How do I reload a dataset to access and continue labelling?

Hi everyone :slight_smile:

I've created my first dataset and have uploaded some labels. After closing the first session, how can I just reload the dataset/web app and start labelling on labels that I didn't do during the previous session?

Best regards,

import subprocess
subprocess.run("prodigy textcat.manual linkedin_posts ./data.json --label Evergreen",
shell=True, check=True, capture_output=True)

Hi! I hope I understand your question correctly – but you should be able to just restart the server, and Prodigy will start where you left off. By default, Prodigy will skip examples that were already annotated, so you're not asked the same question twice.

If you want to re-annotate the examples in your stream, you can save the result to a new dataset, and you'll be able to start at the beginning again.

1 Like

Yes Ines! That's exactly what I was looking for :grinning:

What is the exact syntax for restarting the server, do I still need to pass in the original source file or not?

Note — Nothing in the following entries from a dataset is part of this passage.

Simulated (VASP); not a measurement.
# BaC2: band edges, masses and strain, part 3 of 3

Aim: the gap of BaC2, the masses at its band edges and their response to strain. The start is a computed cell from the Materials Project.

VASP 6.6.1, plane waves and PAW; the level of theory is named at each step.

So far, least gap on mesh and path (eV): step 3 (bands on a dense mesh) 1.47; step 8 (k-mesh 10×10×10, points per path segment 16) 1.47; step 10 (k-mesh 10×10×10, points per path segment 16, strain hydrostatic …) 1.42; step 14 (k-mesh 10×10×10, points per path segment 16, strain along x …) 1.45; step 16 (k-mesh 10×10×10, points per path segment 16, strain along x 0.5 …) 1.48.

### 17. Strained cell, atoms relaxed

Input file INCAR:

prodigy textcat.manual linkedin_posts ./data.json --label Evergreen

You can just re-start with the exact same command :smiley: Prodigy reads your data as a stream (if possible) and it doesn't need to import anything upfront. It just saves the annotations you collect. So when you restart the server, Prodigy will read in the file and start again with the next example that's not yet annotated in the dataset.

1 Like

Thank you Ines :slight_smile:

1 Like